Therefore, I want to have the same setup when it comes to my libraries/user folders: Documents, Music, Pictures and Video. I have a 1to1 relationship between libraries and user folders. For example: the Documents library points to the Documents folder and nothing else.

I want both the admin account on Windows 7 and the admin account on Windows 8 to access them with full permissions.

What I have done so far was to:

  • modify the permissions in Windows 7 and make sure my user account has full permissions;
  • login to Windows 8 and give full permissions to admin user account used on that OS.

The trouble is: each time I login to Windows 7, it seems to forget that my user account has full permissions. Then, I need to take ownership of each folder, in order to use it.

When I log back to Windows 8, it never has issues remembering permissions and I can access these folders without trouble. However, when I go back to Windows 7, I have the same troubles again and need to take manual ownership of these folders.

How should I setup the permissions so that I have access to these folders from both OSes and admin accounts?

Do I have to change some security policy in Windows? If yes, which? I can't find one relevant to my problem.
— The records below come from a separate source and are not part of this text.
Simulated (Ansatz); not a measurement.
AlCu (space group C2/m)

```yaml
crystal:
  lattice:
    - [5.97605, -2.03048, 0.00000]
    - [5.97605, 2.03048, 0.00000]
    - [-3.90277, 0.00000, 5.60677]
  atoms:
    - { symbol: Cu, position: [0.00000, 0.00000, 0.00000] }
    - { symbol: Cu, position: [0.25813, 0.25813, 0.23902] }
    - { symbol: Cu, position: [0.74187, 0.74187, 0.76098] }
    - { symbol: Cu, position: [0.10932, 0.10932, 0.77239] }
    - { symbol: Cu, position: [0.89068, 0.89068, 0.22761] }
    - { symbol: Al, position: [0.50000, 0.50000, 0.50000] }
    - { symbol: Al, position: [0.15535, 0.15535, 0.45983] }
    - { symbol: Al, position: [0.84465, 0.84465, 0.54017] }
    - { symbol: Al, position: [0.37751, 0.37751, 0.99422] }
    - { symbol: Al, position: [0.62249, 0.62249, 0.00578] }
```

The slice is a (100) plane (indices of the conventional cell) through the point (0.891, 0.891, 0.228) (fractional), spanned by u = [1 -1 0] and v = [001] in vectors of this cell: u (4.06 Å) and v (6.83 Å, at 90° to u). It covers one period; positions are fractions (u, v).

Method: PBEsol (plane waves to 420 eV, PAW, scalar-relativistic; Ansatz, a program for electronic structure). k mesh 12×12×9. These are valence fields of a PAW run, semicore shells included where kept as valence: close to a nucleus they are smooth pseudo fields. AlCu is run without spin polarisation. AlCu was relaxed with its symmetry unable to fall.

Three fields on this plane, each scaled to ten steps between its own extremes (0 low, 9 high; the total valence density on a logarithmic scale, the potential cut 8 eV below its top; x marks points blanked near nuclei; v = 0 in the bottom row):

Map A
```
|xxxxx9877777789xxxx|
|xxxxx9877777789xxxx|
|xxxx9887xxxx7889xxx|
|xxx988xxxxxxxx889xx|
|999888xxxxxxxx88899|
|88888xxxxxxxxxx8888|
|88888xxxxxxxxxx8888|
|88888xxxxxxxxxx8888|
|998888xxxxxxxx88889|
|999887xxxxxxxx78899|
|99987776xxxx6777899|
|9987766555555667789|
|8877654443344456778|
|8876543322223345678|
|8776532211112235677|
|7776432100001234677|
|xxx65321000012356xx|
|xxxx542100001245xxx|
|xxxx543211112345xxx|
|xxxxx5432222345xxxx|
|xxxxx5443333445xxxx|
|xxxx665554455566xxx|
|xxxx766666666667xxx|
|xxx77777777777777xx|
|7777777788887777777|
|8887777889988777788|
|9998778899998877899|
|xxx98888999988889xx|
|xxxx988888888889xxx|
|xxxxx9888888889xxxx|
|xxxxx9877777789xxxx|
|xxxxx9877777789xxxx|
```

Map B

Update: I have noticed that this problem is fixed in Windows 8 Release Preview. Apparently, it was a bug relevant for Windows 8 Consumer Preview.

Best Answer

You need to grant permissions to the Everyone group to your folders.

The problem you are running into is the local accounts on one OS install are unknown to the other OS install. Without a bridging entity, for all intents and purposes, the OS has no idea that the other OS exists.

Another solution that will mitigate this is to join computers with a domain controller.

By taking ownership of the folder, you are only furthering the problem.